New research from Scotland could allow farmers to monitor the status of their herd remotely, writes Chris Harris for TheCattleSite.

An intelligent monitoring system is being developed that will tell the farmer about individual movements of cattle and be able to see changes in movement which could indicate welfare problems or even the fertility status of the cow.

The team from Embedded Technology solutions says the system can show when a cow's movements change and this change in movement can determine the oestrus of the animal and accurately predict timings for artificial insemination.

The system - the Silent Herdsman - monitors the movements of the cow through a transmitter in a collar around the cow's neck.

The transmitter only transmits when there is a change in the cow's movement and the information can be recorded on a PC and can be disseminated through the internet to a phone or other receiving devices.

"Technology can be used as a platform for conveying welfare information about individual animals without the need for husbandry practices, which represent a significant cost to the farmer," Ivan Andonovic from Embedded Technology Solutions told a recent research and development conference organised by Quality Meat Scotland in Perth.

"As a result of the low cost and wide availability of digital processing, storage and communication technologies, it has now become cost effective to monitor and capture representations of the condition of individual systems or processes to a level of detail that has been previously unknown.

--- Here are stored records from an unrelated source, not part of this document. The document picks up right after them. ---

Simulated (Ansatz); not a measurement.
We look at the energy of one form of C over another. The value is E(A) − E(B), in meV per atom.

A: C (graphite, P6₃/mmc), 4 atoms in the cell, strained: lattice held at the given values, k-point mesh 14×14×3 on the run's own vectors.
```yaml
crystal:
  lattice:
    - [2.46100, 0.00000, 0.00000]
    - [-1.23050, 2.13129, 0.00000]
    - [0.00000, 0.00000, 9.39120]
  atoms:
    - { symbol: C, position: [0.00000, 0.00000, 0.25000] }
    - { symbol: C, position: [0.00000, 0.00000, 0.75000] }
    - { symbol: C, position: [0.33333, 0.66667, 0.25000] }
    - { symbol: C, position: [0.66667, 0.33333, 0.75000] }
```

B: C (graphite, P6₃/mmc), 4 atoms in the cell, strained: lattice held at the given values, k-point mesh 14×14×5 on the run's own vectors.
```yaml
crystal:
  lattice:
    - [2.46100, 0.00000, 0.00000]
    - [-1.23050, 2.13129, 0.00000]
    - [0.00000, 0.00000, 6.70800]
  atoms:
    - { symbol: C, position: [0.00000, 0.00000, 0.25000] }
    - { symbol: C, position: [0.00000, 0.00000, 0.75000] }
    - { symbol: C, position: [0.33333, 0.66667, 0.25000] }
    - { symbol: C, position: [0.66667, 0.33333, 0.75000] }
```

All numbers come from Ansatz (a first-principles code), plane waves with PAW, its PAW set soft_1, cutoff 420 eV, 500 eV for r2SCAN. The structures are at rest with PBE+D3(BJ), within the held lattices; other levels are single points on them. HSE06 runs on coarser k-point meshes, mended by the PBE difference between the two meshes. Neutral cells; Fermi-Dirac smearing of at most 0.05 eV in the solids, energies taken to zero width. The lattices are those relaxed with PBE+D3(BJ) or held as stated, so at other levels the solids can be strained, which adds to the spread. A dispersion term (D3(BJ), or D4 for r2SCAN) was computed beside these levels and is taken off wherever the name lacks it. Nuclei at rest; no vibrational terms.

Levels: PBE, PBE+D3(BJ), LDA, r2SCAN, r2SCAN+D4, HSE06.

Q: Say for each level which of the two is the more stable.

"As a consequence, welfare monitoring can take place with greater regularity than would be practical with farm staff allowing remote access, removing the need for potentially expensive specialised farm staff interventions to collect data."

Dr Andonovic said that apart from monitoring movements that show when the cows are ready for artificial insemination, the device should also monitor other welfare and health issues such as lameness, illness and parturition.

He said the accuracy of the Silent Herdsman system has been measured to be 86 per cent.

He added that he is now looking for the farming community to come forward with further applications to which the remote monitoring can be applied to develop the technology further.